Title: Sinner’s Gin (Sinners #1)
Author Name & Publisher: Rhys Ford (Dreamspinner Press)
Publication Date & Length: December 24, 2012 – 260 pgs
There’s a dead man in Miki St. John’s vintage Pontiac GTO, and he has no idea how it got there.
After Miki survives the tragic accident that killed his best friend and the other members of their band, Sinner’s Gin, all he wants is to hide from the world in the refurbished warehouse he bought before their last tour. But when the man who sexually abused him as a boy is killed and his remains are dumped in Miki’s car, Miki fears Death isn’t done with him yet.
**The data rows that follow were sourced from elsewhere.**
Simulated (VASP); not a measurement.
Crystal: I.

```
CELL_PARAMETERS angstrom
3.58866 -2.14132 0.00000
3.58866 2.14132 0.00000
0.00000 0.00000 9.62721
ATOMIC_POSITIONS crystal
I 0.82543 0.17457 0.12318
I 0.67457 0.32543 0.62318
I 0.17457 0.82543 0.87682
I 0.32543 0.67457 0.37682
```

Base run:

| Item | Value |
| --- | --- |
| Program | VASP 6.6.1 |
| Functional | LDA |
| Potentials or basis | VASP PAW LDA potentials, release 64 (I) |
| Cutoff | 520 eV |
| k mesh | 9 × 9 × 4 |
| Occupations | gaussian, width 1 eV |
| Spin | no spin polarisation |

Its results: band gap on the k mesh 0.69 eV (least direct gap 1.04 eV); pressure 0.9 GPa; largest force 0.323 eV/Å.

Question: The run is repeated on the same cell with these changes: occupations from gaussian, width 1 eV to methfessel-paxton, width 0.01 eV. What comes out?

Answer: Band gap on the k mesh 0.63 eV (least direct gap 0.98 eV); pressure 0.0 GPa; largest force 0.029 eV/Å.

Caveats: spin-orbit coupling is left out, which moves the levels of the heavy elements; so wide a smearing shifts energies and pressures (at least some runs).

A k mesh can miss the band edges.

Kane Morgan, the SFPD inspector renting space in the art co-op next door, initially suspects Miki had a hand in the man’s murder, but Kane soon realizes Miki is as much a victim as the man splattered inside the GTO. As the murderer’s body count rises, the attraction between Miki and Kane heats up. Neither man knows if they can make a relationship work, but despite Miki’s emotional damage, Kane is determined to teach him how to love and be loved — provided, of course, Kane can catch the killer before Miki becomes the murderer’s final victim.
I loved this. Injured and grieving, Miki is an absolute mess when he meets Kane, a giant, solid police detective. The men contrast on so many levels. If rock star and cop are an unlikely combination, so is the street kid and the suburban boy from a huge happy family. And it might be even more unlikely for a cop to fall for a murder suspect.
The chemistry between Miki and Kane is brilliant. Miki doesn’t trust easily and both men find relationships difficult. An orphan whose exact birthdate is unknown, Miki is overwhelmed by Kane’s family – especially his overbearing mother.
The men work out their relationship against the backdrop of a murder investigation. Kane struggles to keep Miki safe as he races to uncover the identity of the person threatening Miki and the people around him.
There are a few believability issues with this story – especially with the mystery/suspense aspect of it. Because the characters are compelling and I was completely in love with Miki, Kane and their relationship, I chose to ignore the little wobbles with the plot.
Miki’s backstory is dark. The author writes about neglect, sexual abuse and child exploitation sensitively and tenderly, but parts of this book were quite difficult to read. I think the light-hearted scenes with the Morgan family worked well to keep the whole book from being too dark.
Singer’s Gin was a good book to start a new series by Rhys Ford. This book had everything you find in Rhys Ford’s books. It had humor, romance and of course crimes. This had a good crime mystery to it, but what I really like is the humor throughout the book. At one point Miki was having so many cops in his home he made the following comment which I just loved: “I’m thinking of opening up a doughnut shop. It seems like I’d get steady business.” Humor like that makes Rhys Ford’s books fun to read.
The characters I thought were great, you have Kane, the cop, who was finding it hard to stay away from Miki while investigating the crimes. At first I wasn’t nuts about Miki, I thought he was weak crying all the time but with all he was through by the end of the book they made a good couple, it just worked.
I’m looking forward to the next installment in this series, great read.
Rhys Ford was born and raised in Hawai’i then wandered off to see the world. After chewing through a pile of books, a lot of odd food, and a stray boyfriend or two, Rhys eventually landed in San Diego, which is a very nice place but seriously needs more rain.
Rhys admits to sharing the house with three cats of varying degrees of black fur and a ginger cairn terrorist. Rhys is also enslaved to the upkeep a 1979 Pontiac Firebird, a Toshiba laptop, and an overworked red coffee maker.